Most of the research that HISDU is involved with has the requirement that data be collected in isolated settings, which includes no internet access, no local network and no IT support. Given this, the principle investigators would like data to be entered on site, often for rapid turn around on interventions or for informing local policy implementers. Ideally a data collection system would be distributed, perhaps with a web based interface, using an enterprise rated database management system managed remotely by qualified systems administrators, however this is simply not possible for remote site projects on limited budgets.

After examining the offerings from the likes of Epi Info or EpiData, we usually fall back to Microsoft Access. Not because MS Access has any particular inherent quality over these other packages, but because if there is any local support then they usually more likely to be qualified to handle MS Access rather than EpiData or FileMaker. Additionally, most investigators are aware of MS Access, being part of the Microsoft Office installation on their computers.

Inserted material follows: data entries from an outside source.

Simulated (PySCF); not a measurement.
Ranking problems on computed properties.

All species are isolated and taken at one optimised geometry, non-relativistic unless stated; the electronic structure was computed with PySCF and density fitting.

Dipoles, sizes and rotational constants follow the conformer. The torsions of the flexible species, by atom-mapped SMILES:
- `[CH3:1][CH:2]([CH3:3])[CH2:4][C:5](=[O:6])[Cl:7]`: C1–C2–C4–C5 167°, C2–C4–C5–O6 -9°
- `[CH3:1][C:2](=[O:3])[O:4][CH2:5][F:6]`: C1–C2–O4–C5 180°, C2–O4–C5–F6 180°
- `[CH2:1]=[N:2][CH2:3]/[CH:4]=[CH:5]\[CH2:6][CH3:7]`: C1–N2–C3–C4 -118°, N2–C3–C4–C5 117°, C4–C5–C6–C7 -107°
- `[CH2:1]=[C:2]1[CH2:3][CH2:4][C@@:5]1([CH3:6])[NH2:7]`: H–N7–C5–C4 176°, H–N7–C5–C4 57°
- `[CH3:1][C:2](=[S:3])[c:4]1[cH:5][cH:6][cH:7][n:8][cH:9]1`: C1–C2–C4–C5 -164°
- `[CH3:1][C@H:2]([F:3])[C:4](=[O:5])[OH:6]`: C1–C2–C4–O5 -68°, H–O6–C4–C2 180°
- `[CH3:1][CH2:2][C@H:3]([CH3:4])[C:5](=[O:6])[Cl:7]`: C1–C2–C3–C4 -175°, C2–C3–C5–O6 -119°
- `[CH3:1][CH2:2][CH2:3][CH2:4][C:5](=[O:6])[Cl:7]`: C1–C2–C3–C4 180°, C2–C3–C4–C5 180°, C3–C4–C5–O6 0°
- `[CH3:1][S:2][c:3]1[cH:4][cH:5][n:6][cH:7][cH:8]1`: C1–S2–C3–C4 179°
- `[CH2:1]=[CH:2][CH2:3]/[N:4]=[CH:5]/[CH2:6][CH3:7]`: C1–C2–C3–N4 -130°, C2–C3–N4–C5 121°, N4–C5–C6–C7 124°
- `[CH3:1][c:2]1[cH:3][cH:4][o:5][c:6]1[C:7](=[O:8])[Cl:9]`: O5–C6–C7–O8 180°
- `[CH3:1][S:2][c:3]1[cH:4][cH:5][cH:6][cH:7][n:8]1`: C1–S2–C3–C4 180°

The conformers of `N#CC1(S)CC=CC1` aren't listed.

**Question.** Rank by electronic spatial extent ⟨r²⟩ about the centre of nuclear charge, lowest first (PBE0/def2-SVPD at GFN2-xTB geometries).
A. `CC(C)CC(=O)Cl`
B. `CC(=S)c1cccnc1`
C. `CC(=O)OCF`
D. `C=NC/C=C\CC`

What is wrong with Microsoft Access? Many things. The worst of which is that the databases tend to bloat themselves full of air rather quickly, particularly with dynamically modifying forms; in Access version 2007 you can tell the database to compact itself on exit ... but if you're running the database on a network drive then a bug appears to randomly delete the entire database. The limit of 250 fields per table becomes burdensome with regards to questionnaires despite what some advocates of "normal form" would say. Occasionally MS Access will put itself in a state where it will crash for no readily apparent reason when editing forms, although this has become less of a problem with newer versions. The object oriented nature MS Access means that vital options are widely distributed across a large number of menus, slowing development. Visual Basic for Applications (VBA) can make discovering that vital little property a rather lengthy investigation. Form construction in a customised manner is often a very manual process and cannot be automated beyond the small selection of templates that Microsoft supplies.

However, given suitable development time, the results can be pleasing, and the level of control is well above that of most other packages. Once you have built up a set of standard VBA modules then you can become quite efficient at producing solid forms and processes that can output codebooks, analysis conversion code and some statistical analyses.

When Microsoft Access runs slow
Occasionally Microsoft Access (2007) starts operating exceedingly slowly when you are editing forms or reports. Clearing temporary files, removing and reinstalling Microsoft Office, cleaning the registry (thank you CCleaner) just does not appear to solve anything. If you have a network printer then try setting the default printer to something local.